One of the things that drives me crazy about a lot B2B marketing is all of the "nothing" words that are used. You know, those words that are totally overused to the point that they don't mean anything.
In fact, Kate had a great example of this in her post yesterday as she pleaded that we avoid this type of content on our websites: "We are dedicated to achieving maximum effectiveness by providing state of the art implementation of IT with leading-edge technology that enables businesses to achieve faster ROI." Yuck!
So, I was thrilled to see that David Meerman Scott published an updated list of gobbledygook phrases in his blog yesterday.
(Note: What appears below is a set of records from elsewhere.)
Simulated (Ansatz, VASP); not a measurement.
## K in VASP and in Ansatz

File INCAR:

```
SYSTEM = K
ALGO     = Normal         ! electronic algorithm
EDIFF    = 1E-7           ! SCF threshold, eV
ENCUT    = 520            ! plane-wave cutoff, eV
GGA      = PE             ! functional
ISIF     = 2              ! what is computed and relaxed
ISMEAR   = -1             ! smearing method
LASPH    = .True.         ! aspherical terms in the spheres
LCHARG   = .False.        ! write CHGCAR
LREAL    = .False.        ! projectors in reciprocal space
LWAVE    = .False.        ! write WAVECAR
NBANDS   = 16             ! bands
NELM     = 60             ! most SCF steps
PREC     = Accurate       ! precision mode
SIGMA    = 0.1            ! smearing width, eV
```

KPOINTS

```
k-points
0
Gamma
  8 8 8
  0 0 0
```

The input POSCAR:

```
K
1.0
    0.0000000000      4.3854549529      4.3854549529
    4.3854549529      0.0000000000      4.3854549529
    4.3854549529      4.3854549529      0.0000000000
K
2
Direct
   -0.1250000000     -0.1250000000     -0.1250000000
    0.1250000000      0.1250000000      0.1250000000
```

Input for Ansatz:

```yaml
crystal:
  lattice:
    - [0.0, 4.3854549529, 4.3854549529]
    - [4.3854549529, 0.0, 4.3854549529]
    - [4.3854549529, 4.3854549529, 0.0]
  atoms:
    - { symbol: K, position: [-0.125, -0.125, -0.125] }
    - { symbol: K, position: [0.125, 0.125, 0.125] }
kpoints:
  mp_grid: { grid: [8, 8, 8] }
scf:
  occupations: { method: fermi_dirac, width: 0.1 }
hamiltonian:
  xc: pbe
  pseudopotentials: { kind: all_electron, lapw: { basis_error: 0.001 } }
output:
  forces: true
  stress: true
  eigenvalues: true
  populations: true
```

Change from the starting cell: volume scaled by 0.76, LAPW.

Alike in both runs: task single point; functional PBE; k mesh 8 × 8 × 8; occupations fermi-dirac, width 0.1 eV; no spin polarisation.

If you aren't familiar with gobbledygook, these are the "jargon-laden phrases that are over-used in your industry" that Scott discussed in his 2007 e-book "The Gobbledygook Manifesto" (a highly-recommended and quick read).
There are 325 phrases that are identified as gobbledygook, but here are the top ten offenders for 2008:
- Pleased to
- Focused on
- Leading provider
- New and improved
- 120 percent
The gobbledygook words in the e-book and the updated list are from press releases, but the application is obvious for all of B2B communications. When you use these types of words, you don't sound smart. Instead, your audience is tuning you out because they have no idea what you are trying to say, and they don't have the time to figure it out.
So what is a B2B marketer to do?
For starters, post a copy of the gobbldeygook words -- the original list as well as the updates -- somewhere close by where you work, and vow to avoid using them whenever possible. The more you familiarize yourself with these terms, the more you will wince when you use them.
As Scott mentions in his post, you can also go to the Goobledygook Grader where you can paste in your text for an automatic "gobbledygook grade" as well as a readability level (minimum level of education needed to understand your content).
Another tip I love is to remove any references to your product/service in whatever you're writing and do the same in something similar that a competitor has written. Have a colleague read both versions, and if they can't easily identify which piece is about your company, then you have some work to do.
It all comes back to understanding your buyer and writing specifically for that person. Take time to really understand who you are writing for and write in words that person can relate to, not words you think they want to hear. It may be tough at first, but your writing -- and messaging -- will be much better as a result.
What gobbledygook words drive you crazy, and, more importantly, what do you do to avoid them?